First it was a rural city, and then became the place of a legendary battle; the victory of Athenians over the Persians (490B.C.) gave birth to a Race that inspires the world. The Marathon Race.
Pheidippides was a long-distance runner or courier as we can say today but for Ancient Greece it was a hero and his accomplishment an inspiration for the modern sporting event of Marathon Race.
490 B.C. the Persian fleet anchored in the bay near Marathon turning the plain into a battlefield for an invasion to Athens state. Miltiades the Athenian general sends Pheidippides to run to Sparta and ask for their help. He covered the distance from Marathon to Sparta and back in 2 days. As Spartans didn’t joined Miltiades ordered Athenians along with a small force from Plataea for a general attack that led to a triumph.
Pheidippides was send again running, from Marathon to Athens to announce the news of victory to fellow Athenians and that joyful message was his last word.
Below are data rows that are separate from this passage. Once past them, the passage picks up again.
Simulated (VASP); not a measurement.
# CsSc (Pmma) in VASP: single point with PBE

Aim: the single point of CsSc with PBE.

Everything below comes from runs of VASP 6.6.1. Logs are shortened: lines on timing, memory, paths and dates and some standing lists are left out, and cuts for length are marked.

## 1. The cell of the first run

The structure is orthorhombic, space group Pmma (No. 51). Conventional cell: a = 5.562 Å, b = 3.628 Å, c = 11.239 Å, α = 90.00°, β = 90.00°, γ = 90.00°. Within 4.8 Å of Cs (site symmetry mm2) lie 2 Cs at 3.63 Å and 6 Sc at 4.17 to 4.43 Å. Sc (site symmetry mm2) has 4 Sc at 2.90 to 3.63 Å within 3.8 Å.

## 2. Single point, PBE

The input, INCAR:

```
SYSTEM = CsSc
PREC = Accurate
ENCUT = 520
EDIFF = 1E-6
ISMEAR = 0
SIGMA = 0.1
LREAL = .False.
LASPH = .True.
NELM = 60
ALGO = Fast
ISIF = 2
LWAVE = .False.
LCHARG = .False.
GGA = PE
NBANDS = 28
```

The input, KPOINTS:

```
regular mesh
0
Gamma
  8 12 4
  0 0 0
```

The Battle of Marathon is often seen as a pivotal moment in European history, since the following two hundred years saw the rise of the Classical Greek civilization.
Even now a trip to Marathon can lead you back in time and the remains of this legendary triumph. A visit to the Marathon Tomb, the Archaeological Museum and the coastline of Marathon town can make you breathe few drops of history.
Join the Marathon Race running or power walking can make you feel like a modern hero.
The Marathon is more than a Race is an idea that unites the world. People come together for a lifetime experience of will-power, endurance and joy. All started at 1894.
14 centuries after Pheidippides run, a French professor became the man behind the idea and revival of this challenging act.
Michel Breal suggested to Baron Pierre de Coubertin who was vigorously trying to establish the birth of the Modern Olympic Games in 1896 in Athens to include the race of Pheidippides as the “Marathon Race”, this way, said Breal, Modern Olympic Games will have something of the ancient glory of Greece.
Breal also created a silver cup to be awarded to the winner of the first Marathon.
The enthusiasm of the revival of Olympic Games in Athens became even greater when Spyros Louis, a Greek water-carrier entered the Olympic Stadium as the winner of the Marathon Race.
The same stadium, Panathenaic Stadium is the finish line of the annual Athens Marathon, the Authentic.